Why Putting Your ID on an iPhone Might Be Unsafe

Convenience or risk?

Key Takeaways

  • iOS 15 will allow users to store their driver’s license on their iPhone.
  • Apple says putting an ID on your phone will be convenient and could be accepted at airports.
  • Privacy experts warn that putting government documents on your phone comes with risks.
Woman checking-in on phone in airport

Oscar Wong / Getty Images

You’ll soon be able to store your ID on an iPhone, but the move is raising eyebrows among some privacy experts. 

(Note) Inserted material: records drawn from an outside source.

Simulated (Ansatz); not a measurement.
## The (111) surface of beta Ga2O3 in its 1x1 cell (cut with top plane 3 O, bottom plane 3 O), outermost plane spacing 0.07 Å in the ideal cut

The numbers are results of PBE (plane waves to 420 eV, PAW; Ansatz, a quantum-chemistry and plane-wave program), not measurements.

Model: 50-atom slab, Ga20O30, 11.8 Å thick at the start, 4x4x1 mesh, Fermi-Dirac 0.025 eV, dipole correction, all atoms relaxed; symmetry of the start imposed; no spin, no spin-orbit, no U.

Apple announced a new feature to let users scan their driver's licenses and save them to their iPhones to use as a valid form of identification. It’s part of a continuing effort to make iPhones a one-stop-shop to hold everything from credit card data to movie tickets. Putting government documents on your phone is different, however. 

"The most immediate security risk is that losing your iPhone will be even more like losing your physical wallet and that someone who steals or recovers your lost iPhone will now be able to access your driver's license," Christopher Budd, a senior threat communications manager at the cybersecurity firm Avast, said in an email interview. "Another risk is that any malware that can access the Apple Wallet will be able to access the driver’s license stored there as well."

Coming to Your iPhone This Fall

Apple says the new ID feature will help get you through airport security and other places faster. The company is working with state authorities and the Transportation Security Administration on the plan, and it’s expected to launch this fall with iOS 15.

However, this technology is so new that right now, that benefit is mostly theoretical, Budd said. It’s unclear if an Apple Wallet-stored copy of your driver’s license will be accepted by government agencies like the TSA as a valid form of official identification.

Driver's License ready to use on iOS 15


"There will probably be new services that can make use of your ID, including government services, utilities, insurance, gaming, and more," Jason Hong, a researcher in Carnegie Mellon’s CyLab Security & Privacy Institute, said in an email interview. "Anything that needs identification, age verification, or filling in your address could use this."

You also don't have to worry as much about losing your wallet, and your data can also be more easily backed up, Hong said. 

"In the long run, digitized IDs also help reduce certain kinds of identity theft and fraud," he added. "For example, the IRS could cut down on fake tax refunds, and credit card companies could reduce the use of stolen credit cards."

"Convenience nearly always comes at a cost, and there is a danger that this creates opportunities for greater levels of surveillance."

Apple’s move could create a more secure version of driver licenses, as it makes it harder to create fake IDs, Brad Ree, chief technical officer of the ioXt Alliance, a cybersecurity organization, pointed out in an email interview. 

"In addition, having IDs on iPhones will help reduce theft of additional important items that may be carried in wallets since wallets are typically left in cars or gym locker rooms," he added. "With most consumers carrying their phones for music, payment options, and even fitness tracking, consumers rarely have their wallets handy—and when they do, it's typically during the few times that they get a ticket driving to the gym."

Privacy and Security Risks Abound

But having an ID on your phone comes with privacy risks, Hong warned. For example, there’s a question looming about how Apple and other companies will use these digital IDs. 

"Apps are already highly aggressive in terms of what kind of smartphone data they try to use, and IDs will make it even worse," he said.

Woman holding smartphone and passport at airport

Yiu Yu Hoi / Getty Images

There’s also a question of equality. "For example, not everyone has a driver's license," Hong pointed out. "Services also should be compatible with a wide range of devices too, not just iOS smartphones, so it would be better if it were an open standard." 

There is a threat that the introduction of legitimate digitized IDs may create the opportunity for authorities to demand ID in more public locations, privacy expert Ray Walsh said in an email interview. This could vastly increase surveillance and cause people to be tracked constantly. 

"Convenience nearly always comes at a cost, and there is a danger that this creates opportunities for greater levels of surveillance," he added.